On New Year's Day 2013, Ellen Garner and Chad Kohls were sleeping in an attic that had been converted into an apartment. The fire started on the second floor of the house on Digby Ave. Garner and Kohls tried to escape through the window but an air conditioning unit was blocking it. When they tried to escape by going down the stairs, they were overcome by smoke.
"Ellen and Chad left us enough clues to the panic they went through that. To really how trapped they were," said Ann Garner, Ellen's mother.
Ann Garner said she does not want another family to lose a child the way that she and her husband lost Ellen. The Garners and Chad Kohls's parents want the state fire code changed for single-family homes that have been converted into apartments. The families want the state to require landlords to have two exits for apartments above the second floor. Ann Garner said landlords could comply with the changes they're calling for by installing a fire escape or a permanent escape ladder.
"The cost is $260. It's a one-time cost. It's made out of steel and chain. It can hold a thousand pounds. It's attached permanently under the egress window," Garner said.
The Garners and Kohls are left with memories of their children.
"He was a great young man. He had a caring heart. He was a hard worker," said Anne Kohls, Chad's mother.
Rod Garner said he found out how much his daughter helped people after she passed away.
"Ellen was just a sweet young lady. She gave us almost 21 years of nearly pure joy," Garner said.
The Garners and the Kohls hope the loss they've suffered will lead to changes that could save lives.

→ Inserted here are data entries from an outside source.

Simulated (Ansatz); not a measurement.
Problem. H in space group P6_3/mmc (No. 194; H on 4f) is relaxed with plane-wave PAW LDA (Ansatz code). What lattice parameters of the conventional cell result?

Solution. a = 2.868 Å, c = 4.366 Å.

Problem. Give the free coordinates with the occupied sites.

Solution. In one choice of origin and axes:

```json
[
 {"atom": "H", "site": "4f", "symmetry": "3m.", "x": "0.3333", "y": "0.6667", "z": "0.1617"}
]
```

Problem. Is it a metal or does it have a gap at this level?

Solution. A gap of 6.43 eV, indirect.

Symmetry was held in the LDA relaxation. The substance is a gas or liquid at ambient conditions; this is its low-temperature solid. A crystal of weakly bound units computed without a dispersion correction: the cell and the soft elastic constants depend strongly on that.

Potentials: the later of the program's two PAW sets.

"Give them what they need to be safe. If that's accomplished then we've done our job and Ellen and Chad did not die in vain," Ann Garner said.
State Sen. Bill Beagle is sponsoring the bill. He expects some resistance to it from landlords. If the bill passes, landlords would have six months to make improvements.
Last year, the city of Cincinnati set up a website so students could check to see if properties had passed fire inspections. The home on Digby Ave. was not in compliance with fire codes.